On public procurements, I'm sorry. Why? Because the federal government does not have the capacity to impose that on the provinces, which is why the Europeans wanted us at the table. We were there, but also on issues related to education, health, access to the possibility of being present in the services sectors in these areas, where we explained why not.
In the case of NAFTA, my understanding is that the U.S. doesn't want the states in the U.S. to be present, so normally they shouldn't bother us with public procurements of the provinces, unless they give a commitment that the states in the U.S. will act with reciprocity.
In the case of TPP, it's something else. If we're talking about TPP-1, there was the presence of the provinces that were briefed. In the case of TPP-2, for me it's much more unclear as to how much the provinces can be briefed on what's happening in that unusual round, because of the decision of the United States to tear up the TPP.
On the rest, I think the presence of the provinces is a constructive element in any trade negotiation. Why? Because they can furnish both to the Canadian team, and sometimes to the other team, if the federal government judges it's worthwhile having these types of meetings, informally usually.... It's worthwhile so that people understand exactly what we're talking about on both sides and can commit in the same direction. That hasn't happened in TPP-2, but it is happening in a way in NAFTA, inasmuch as the quality of the briefing and the quality of the team at the federal level is absolutely exceptional.

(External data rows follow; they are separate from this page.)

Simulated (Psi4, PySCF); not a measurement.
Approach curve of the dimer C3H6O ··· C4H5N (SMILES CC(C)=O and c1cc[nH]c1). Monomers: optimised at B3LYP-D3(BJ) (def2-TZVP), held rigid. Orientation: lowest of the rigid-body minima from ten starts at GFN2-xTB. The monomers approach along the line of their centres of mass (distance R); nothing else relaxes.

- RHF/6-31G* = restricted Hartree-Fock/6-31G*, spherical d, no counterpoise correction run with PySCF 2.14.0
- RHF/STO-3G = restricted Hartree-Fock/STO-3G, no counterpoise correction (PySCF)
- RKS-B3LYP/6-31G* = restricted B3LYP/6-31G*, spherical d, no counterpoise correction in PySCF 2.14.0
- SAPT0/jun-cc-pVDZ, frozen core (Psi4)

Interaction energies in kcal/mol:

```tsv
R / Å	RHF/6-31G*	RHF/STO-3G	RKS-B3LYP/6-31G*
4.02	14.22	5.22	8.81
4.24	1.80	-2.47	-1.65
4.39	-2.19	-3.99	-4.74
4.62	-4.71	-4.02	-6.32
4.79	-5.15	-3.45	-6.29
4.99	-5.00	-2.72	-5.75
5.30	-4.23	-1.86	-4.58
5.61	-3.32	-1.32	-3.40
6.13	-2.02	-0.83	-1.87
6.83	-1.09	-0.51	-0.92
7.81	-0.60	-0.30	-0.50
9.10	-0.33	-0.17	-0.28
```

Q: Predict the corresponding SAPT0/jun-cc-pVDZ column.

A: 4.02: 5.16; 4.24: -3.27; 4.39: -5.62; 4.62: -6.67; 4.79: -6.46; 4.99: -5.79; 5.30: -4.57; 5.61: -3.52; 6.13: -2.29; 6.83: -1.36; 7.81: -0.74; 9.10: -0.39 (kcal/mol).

I dare say I never thought I would see that today, but I think the Canadian team is better prepared than the U.S. team, with much less resources. In that sense, it's a good thing the provinces are there at every meeting amongst the Canadian delegation. Why? Because they can have an input on strategy. I saw it in CETA, not only on defending their turf, their constitutional attributions, or their interests in things that are a federal jurisdiction such as agricultural tariffs, but also in terms of strategy around the Canadian table. I think it has been used largely by Steve Verheul.